Rate hikes a distant prospect for more upbeat Fed
The Federal Reserve may appear slightly more upbeat on the economy on Wednesday, though investors should not mistake this cautious optimism for any desire to raise interest rates soon.
Instead, central bank officials will probably reiterate their expectations that official borrowing costs will remain near zero until at least late 2014, and leave open the option to ease policy further if the economy worsens.
The meeting tomorrow is unlikely to provide any new clues to the Fed's next actions, rather leaving open the possibility of new measures depending on the economic outlook, said Richard Gilhooly, a bond market strategist at TD Securities.
Investors wishing for clues to the prospect of a further easing of monetary policy from the central bank may be disappointed, leaving the stock market vulnerable to some selling. Analysts will be keen for any hints of action following the end of the Fed's Operation Twist, its latest effort aimed at keeping down long-term rates.
Economic growth has been just firm enough to weaken the case for additional unconventional stimulus through Fed purchases of government or mortgage bonds. Gross domestic product expanded 3 percent in the fourth quarter but was seen slowing to around 2.2 percent in the first three months of this year.
Still, the Fed's policy-setting panel will probably try to curb any premature market expectations for eventual interest rate hikes by repeating its promise to keep rates on hold.
There won't be much to keep the Fed from their accommodative policies for the foreseeable future, said Victor Li, a former Fed staffer and economics professor at the Villanova School of Business.
The Fed will release a statement outlining its views on policy and the economy at around 12:30 p.m. EDT (1630 GMT) on Wednesday.
While no policy decision appears imminent, the Fed's array of new policy transparency steps should keep economists busy discerning recent shifts in the sentiment of policymakers.
The Fed will release its latest round of quarterly forecasts at 2 p.m. (1800 GMT) on Wednesday and Fed Chairman Ben Bernanke will follow with a news conference at 2:15 p.m. (1815 GMT), where he will likely be peppered with questions on the chances of more easing.
Most analysts think Bernanke will do whatever he can to keep his options open.

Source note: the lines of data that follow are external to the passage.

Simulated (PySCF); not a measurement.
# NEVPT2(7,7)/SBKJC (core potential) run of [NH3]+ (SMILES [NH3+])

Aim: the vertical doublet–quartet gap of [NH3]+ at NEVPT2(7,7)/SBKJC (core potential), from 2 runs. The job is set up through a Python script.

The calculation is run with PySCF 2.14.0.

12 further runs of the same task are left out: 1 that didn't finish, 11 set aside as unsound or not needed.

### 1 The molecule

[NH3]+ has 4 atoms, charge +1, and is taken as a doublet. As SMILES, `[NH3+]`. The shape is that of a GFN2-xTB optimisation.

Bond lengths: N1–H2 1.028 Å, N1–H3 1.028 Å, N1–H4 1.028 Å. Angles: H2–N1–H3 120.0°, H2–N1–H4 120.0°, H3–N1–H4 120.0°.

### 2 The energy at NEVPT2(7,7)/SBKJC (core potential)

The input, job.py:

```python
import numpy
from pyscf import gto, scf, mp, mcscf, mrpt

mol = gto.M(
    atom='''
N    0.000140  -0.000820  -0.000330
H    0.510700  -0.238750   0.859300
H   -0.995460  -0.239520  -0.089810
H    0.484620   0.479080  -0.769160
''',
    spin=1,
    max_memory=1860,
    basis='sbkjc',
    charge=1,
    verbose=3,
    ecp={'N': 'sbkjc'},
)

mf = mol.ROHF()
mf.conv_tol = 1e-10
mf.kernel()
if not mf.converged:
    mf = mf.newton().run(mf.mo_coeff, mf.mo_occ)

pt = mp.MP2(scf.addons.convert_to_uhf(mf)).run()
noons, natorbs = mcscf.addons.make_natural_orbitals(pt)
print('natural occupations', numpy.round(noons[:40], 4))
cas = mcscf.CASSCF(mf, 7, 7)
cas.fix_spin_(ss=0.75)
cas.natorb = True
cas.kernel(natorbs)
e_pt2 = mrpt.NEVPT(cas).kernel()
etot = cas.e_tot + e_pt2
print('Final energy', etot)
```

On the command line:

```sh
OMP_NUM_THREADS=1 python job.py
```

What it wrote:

Since the central bank's last round of GDP, unemployment and inflation forecasts in January, the jobless rate has come down to 8.2 percent from 8.5 percent and the financial situation in Europe has stabilized somewhat, although it is still troubling.
In January, the Fed saw the economy growing between 2.2 percent and 2.7 percent. That range may be revised a bit higher. At the same time, unemployment rate forecasts will likely shift down somewhat from January's 8.2 percent to 8.5 percent range.
Policymakers will also offer individual projections for when they think the first interest rate increase should come and how quickly borrowing costs should rise - though these will appear on charts that do not link them to specific officials' names.
There is a risk that someone with a first (rate) hike in 2014 could drift into seeing that first hike in 2013, said Michael Feroli, an economist at JPMorgan.
If that's the case, the stock market faces the risk of a sell-off as it prices out expectations for further monetary easing from the Fed.
Traders are currently betting the Fed will begin raising rates in April 2014, with short-term futures contracts suggesting they see a 56 percent chance of a rate hike then.
In response to the deepest recession in generations, the Fed lowered benchmark overnight rates effectively to zero in December 2008 and more than tripled its balance sheet by purchasing some $2.3 trillion in government and mortgage bonds to keep long-term borrowing costs down.
According to a Reuters poll published last week, economists have dialed down expectations for a third round of bond purchases. The respondents now see a 30 percent chance of more bond buys, down from 33 percent in a poll in March.
A report early this month that showed job growth slowed sharply in March kept some hope of easing alive, and economists will look eagerly to the next round of jobs data on May 4 for more clues on where monetary policy may be heading.